Nine years ago today at 10.57am we welcomed our son in to the world.
He came in to the world with a huge thud and he was 9lb 4.5oz of perfection – perfect skin, caramel blonde hair, chubby cheeks and bright blue eyes.
He’s still as perfect now.
I didn’t know back then that becoming a mummy would be the hardest but most rewarding job I’d ever do, I didn’t know that motherhood was going to be the polar opposite of everything I had expected, I didn’t know motherhood would be such a rollercoaster of emotion, I didn’t know that motherhood would teach me so much about life, I didn’t know how much motherhood would change the very fabric of who I was, I didn’t know that motherhood would make me a better version of me and I didn’t know that I would become mummy to two of the most amazing children I could ever wish for.
I remember March 13th 2009 like it was yesterday.
The smells, the sounds, the look on Johns face when he told me we’d got a son.
Nine whole years.
It’s true what they say, children grow very quickly.
I feel as though I’ve blinked and now we have a nine year old!
I was looking through old pictures of Billy at 6am this morning and I found I was completely choked up, choked up because time has gone so much faster than I wanted it to, choked because I wish I could turn the clock back and take in every single precious moment again and hold it in my mind and my heart forever, choked because our boy isn’t a boy anymore, he’s a young man.
Mostly when I think about our beautiful boy I feel choked with pride. I can’t begin to tell you how proud I am of him.

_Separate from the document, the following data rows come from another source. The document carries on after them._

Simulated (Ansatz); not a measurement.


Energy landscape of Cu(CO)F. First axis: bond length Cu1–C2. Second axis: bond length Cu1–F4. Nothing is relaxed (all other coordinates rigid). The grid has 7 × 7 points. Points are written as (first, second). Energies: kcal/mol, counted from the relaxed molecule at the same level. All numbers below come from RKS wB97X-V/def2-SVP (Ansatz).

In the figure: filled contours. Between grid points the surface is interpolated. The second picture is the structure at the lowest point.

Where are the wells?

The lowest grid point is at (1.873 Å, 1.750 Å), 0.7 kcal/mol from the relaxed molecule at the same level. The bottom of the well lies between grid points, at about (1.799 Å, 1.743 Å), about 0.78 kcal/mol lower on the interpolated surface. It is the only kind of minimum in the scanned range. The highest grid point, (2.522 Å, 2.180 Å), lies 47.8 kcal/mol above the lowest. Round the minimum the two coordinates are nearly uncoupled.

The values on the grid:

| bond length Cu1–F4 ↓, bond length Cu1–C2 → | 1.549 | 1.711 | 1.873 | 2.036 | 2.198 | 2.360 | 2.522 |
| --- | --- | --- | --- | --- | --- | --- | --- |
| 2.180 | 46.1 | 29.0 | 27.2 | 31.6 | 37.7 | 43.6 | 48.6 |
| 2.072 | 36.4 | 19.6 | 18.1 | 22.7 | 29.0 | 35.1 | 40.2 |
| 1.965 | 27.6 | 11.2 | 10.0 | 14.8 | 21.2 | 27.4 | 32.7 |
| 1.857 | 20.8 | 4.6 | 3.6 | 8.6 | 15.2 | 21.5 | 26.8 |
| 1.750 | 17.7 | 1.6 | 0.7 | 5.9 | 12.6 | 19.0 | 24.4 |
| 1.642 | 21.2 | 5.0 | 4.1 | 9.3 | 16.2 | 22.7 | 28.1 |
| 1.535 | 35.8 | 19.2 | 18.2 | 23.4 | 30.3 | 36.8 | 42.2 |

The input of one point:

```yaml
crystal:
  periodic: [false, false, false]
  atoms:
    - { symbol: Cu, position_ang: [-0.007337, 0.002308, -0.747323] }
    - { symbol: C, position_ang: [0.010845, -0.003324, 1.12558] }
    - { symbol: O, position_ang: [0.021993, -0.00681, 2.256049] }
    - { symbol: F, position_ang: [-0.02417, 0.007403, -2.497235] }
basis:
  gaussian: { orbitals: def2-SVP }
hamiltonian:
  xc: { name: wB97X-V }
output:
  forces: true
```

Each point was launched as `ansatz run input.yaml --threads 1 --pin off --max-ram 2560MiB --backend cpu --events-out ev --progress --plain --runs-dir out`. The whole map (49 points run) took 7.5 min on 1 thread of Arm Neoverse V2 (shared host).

He’s the most caring child I know. He has empathy, he has understanding, he is wise beyond his years, he is thoughtful, he is grateful, he has more friends than I can count.
People have always gravitated towards Billy, there’s always been something super special about him.
He is the best big brother in the world and Isla adores him. He’s not just an amazing son, he’s one of my best friends in the whole wide world.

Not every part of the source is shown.